I was born in Baker, Oregon, but I grew up in northeastern Ohio in the 70s, in Boardman, a suburb of Youngstown. At the University of Pittsburgh I fell in love with academia, college radio, french fries from the O, and the history and philosophy of science, among other things. In 1987 I left Pittsburgh for graduate school in philosophy at the University of California, San Diego.
By 1992 I had a Ph.D., a wife, two daughters (a son would come in 1995), and a job as an assistant philosophy professor at Virginia Tech. Seven years later I was divorced and raising my kids in central Wisconsin, where I taught at UW-Stevens Point. In 2003 the four of us moved to Lewisburg, Pennsylvania, where I remarried and took a job at nearby Bloomsburg University. In 2019 I resigned (from Bloomsburg and academia). I’m proud of the contributions I made to philosophy of science and academia; they’re listed in my CV.

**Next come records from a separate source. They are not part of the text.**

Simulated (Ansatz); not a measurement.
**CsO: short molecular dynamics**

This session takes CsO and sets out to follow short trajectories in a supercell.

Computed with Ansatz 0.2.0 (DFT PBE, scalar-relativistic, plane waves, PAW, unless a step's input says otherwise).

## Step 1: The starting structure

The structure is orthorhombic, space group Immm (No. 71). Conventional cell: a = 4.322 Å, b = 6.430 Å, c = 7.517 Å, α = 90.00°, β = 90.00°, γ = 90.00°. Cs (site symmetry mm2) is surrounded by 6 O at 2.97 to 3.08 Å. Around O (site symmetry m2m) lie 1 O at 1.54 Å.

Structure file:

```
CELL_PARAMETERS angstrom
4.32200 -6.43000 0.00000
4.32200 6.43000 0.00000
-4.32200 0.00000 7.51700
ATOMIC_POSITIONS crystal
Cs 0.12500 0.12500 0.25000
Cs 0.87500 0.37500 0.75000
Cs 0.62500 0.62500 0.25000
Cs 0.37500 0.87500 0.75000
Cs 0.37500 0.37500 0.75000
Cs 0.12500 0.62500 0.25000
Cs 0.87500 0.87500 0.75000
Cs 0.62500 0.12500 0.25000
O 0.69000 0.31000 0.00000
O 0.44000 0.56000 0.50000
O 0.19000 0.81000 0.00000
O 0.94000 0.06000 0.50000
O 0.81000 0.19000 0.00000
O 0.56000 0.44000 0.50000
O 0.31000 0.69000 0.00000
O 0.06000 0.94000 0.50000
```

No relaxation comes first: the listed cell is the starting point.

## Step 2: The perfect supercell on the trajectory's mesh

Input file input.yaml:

Around 2012 I started finding myself on stage—playing guitar in a kindierock band, then doing stand-up, then co-founding a comedy open-mic, and eventually even scripting, booking, and hosting a variety show. In the Fall of 2019 I earned a Graduate Certificate in Audio Storytelling from the Salt Institute for Documentary Studies in Portland, Maine, and moved with my wife to Inwood, at the northern tip of Manhattan. Since then I’ve freelanced, which amounts to: lots of tape syncs; co-producing a couple of NYC-based performance arts podcasts; pitching; recording and producing an audio book; and sometimes even making my own stuff.